I grew up in the analog age when the kinds of friendships were more limited. We didn’t have “facebook” friends, chat buddies, or communicate with people we hadn’t met IRL first. Friends lived close by. The few long-distance friends I had from various camps never lasted long. Mostly, I think, because the effort of communicating via snail mail was too onerous to maintain. In those days, even calling a different part of the state could be expensive. Some of my friends lived in different states altogether.
The phone was also a friend lifeline, especially in the tween years. In those years I was still too young to go out by myself. I used to spend hours and hours talking on the phone with various friends. It seems strange to me that young kids may not have regular access to a phone, unless they have their own cell phone, or can share with someone. In school we passed handwritten notes to each other. I found a stashed box of them a few years ago cleaning out my childhood bedroom.
These days the whole nature of friendship feels fundamentally altered. I have some friends with a more “traditional” friendship. We message somewhat regularly and even, gasp, call each other. These friends don’t live that close so in-person meetings can be a bit tricky.
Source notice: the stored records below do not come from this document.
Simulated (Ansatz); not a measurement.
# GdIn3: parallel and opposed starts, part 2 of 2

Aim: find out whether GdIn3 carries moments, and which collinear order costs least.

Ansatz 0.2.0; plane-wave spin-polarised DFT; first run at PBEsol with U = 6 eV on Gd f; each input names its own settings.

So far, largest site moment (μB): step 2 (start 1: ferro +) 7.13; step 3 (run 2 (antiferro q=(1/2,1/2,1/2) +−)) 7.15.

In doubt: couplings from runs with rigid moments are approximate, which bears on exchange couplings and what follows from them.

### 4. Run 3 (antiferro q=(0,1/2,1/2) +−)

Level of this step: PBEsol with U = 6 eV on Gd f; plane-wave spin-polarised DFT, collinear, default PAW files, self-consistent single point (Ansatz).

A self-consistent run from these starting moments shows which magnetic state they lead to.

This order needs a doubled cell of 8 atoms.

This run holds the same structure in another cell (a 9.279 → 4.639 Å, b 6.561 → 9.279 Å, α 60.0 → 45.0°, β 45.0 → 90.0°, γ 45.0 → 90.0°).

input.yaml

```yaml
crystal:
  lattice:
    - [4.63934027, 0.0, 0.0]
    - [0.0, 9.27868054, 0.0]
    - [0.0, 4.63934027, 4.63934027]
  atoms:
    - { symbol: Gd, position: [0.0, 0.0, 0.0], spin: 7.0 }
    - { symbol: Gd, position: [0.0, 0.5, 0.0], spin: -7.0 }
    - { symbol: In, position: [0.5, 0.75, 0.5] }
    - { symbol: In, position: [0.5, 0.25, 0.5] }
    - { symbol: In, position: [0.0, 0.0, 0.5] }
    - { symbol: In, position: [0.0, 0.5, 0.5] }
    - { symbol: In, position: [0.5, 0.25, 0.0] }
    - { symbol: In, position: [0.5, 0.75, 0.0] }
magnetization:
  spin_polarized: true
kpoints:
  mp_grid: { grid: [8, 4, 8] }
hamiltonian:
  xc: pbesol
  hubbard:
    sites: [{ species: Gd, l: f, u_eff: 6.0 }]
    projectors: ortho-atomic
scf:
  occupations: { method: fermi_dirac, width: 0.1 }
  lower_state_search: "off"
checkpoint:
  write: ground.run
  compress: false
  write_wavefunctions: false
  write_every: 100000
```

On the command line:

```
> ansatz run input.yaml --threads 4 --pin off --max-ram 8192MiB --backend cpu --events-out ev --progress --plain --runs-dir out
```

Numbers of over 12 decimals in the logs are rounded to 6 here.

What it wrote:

Then there are others with whom I communicate mostly through messaging with the occasional in-person meetings. These I find more challenging to understand the nature of the friendship. It’s easy to hide behind text messages and slow the pace of communication. Responses can be delayed, vague, or even non-existent leaving the other person to wonder. Recently I was wondering about some friends. Shockingly, I got my answer accidentally through social media. Photo confirmation popped up in my feed one day confirming my suspicions that I had been dropped. I wouldn’t say I had FOMO over this, but it was a devastating way to find out. I also rarely use social media, so the whole thing felt weird and unsettling to me.
True friends, however, are the ones you can contact through any medium, anytime. When you do, they’re happy to hear from you. They’ll reach out if you’ve “gone dark” for a while. Most importantly, you can always pick up where you left off, even if you have a few kinks to work out every once in a while.